The Feast of the Entry of the Mother of God: the Prelude to our Reformation

20 November 2021

‘The Lord has glorified your name throughout all generations. Through you, the Lord will reveal his redemption to Israel in the last days’ (Protevangelium of James, 7, 2).

The feast of the Entry of the Mother of God, and the Church remembers the fulfilment of the  promise of the forebears, Joachim and Ann. A few years before the incarnation of the Word, a barren, childless couple, Joachim and Ann, who were devasted at their inability to have children, were told by an angel of the Lord that they would have a child who would loose the curse which tormented them. The elderly couple’s daughter grew and, at the age of three, the promise of her parents to God was fulfilled and she was dedicated in the Temple of Jerusalem.

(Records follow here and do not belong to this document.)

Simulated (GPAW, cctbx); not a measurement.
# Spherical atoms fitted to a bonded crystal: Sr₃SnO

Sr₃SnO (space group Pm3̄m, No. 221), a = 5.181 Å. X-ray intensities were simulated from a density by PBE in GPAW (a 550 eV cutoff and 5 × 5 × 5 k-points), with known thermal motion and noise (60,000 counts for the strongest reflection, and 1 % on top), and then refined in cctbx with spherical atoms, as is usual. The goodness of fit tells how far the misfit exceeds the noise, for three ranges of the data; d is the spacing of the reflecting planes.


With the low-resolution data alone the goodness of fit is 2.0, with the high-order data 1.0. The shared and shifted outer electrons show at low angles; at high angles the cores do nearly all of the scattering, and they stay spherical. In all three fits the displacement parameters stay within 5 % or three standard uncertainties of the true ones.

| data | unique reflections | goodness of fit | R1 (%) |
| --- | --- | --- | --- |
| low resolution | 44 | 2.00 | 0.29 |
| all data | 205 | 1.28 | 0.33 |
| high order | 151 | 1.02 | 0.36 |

The narrative of the feast of the Entry of the Mother of God comes from the apocryphal, non-Biblical tradition, in particular from the ‘Protoevangelium of James’. In the relevant portion of the book, (7, 1- 8, 1), there is a description of the intention of the forebears to fulfill the dedication of Mary to God from as early as her second year. On the initiative of Ann, however, the transfer of the Mother of God to the Temple was delayed until she completed her third year, so that she would be aware of what was happening and would not fuss and ask for her parents. George of Nicomedia wonders at the behavior of the Mother of God at her separation from her parents, noting that she did not react as any other three-year-old infant would have done, but submitted to the divine will.

According to the Byzantine emperor, Leo the Wise, the entry and dedication of the Mother of God at the Temple is a gift to God. The gift of Mary in the Temple served three aims: a) the assuaging of divine wrath over the disobedience of Adam and Eve; b) the remaking of human nature which had been blemished by the ancestral sin; c) the securing of God’s mercy for the comfort of the human race.

Germanos of Constantinople tells us that the Mother of God was set in the Temple of God as a foundation stone and offered to him as a candle more treasured than gold or precious stone, while the forebears are compared to two interflowing rivers which have their source in paradise.

The age of the Mother of God at her entry into the Temple is an important factor for Patristic tradition. Apart from the intrinsic sanctity of the number three, according to Germanos and Tarasios of Constantinople, the three in Mary’s age is linked to a variety of hagiographical instances in both the Old and New Testaments. George of Nicomedia interprets her age of three through the prism of the Church’s triune dogmatic teaching concerning God and says that it expresses the spotlessness of the Mother of God, through whom the power of the Holy Trinity entered the world, fulfilling the Father’s promise to save humankind through the person of Christ. According to the same author, the indivisibility of the Triune God is thus revealed, as is the reunification of the divided world in common worship of the one God. This is due to Mary’s contribution to the implementation of God’s providential plan.

The entry of Virgin into the Temple and her nine-year sojourn there is the preface for the preparation of the incarnation of the Word and for his redemptive mission. The feast of the Entry has a direct parallel in that of the Reception of the Lord [2 February], at which the forty-day-old Christ was taken into the Temple by the venerable Symeon. The priest Zachariah welcomed the Mother of God and brought her, without protest, into the Temple in Jerusalem, just as Symeon, as another Zachariah, took into his arms her Son, the Son of God, at the same time prophesying concerning the Savior’s redemptive mission.

The Entry is not some ordinary commemoration of a particular event, but the beginning of our preparation for the implementation of the plan for our salvation through the person of Christ. It is a declaration of God’s promise to return our human nature to its ancient glory. It is the beginning of our life in Christ, with the expulsion of our former self. The message of the feast is that we must accompany the Mother of God not on the upwards steps of the earthly Temple of the Law, but on those leading to the celestial altar. The Mother of God calls upon us to follow her and to prepare ourselves, by cultivating God’s gifts with which we were endowed on the day of our baptism. The Mother of God calls upon each of us to be an instrument and vessel of divine grace, just as she became the most honorable and pure vessel of the divine presence through her part in the incarnation of the Son and Word of God.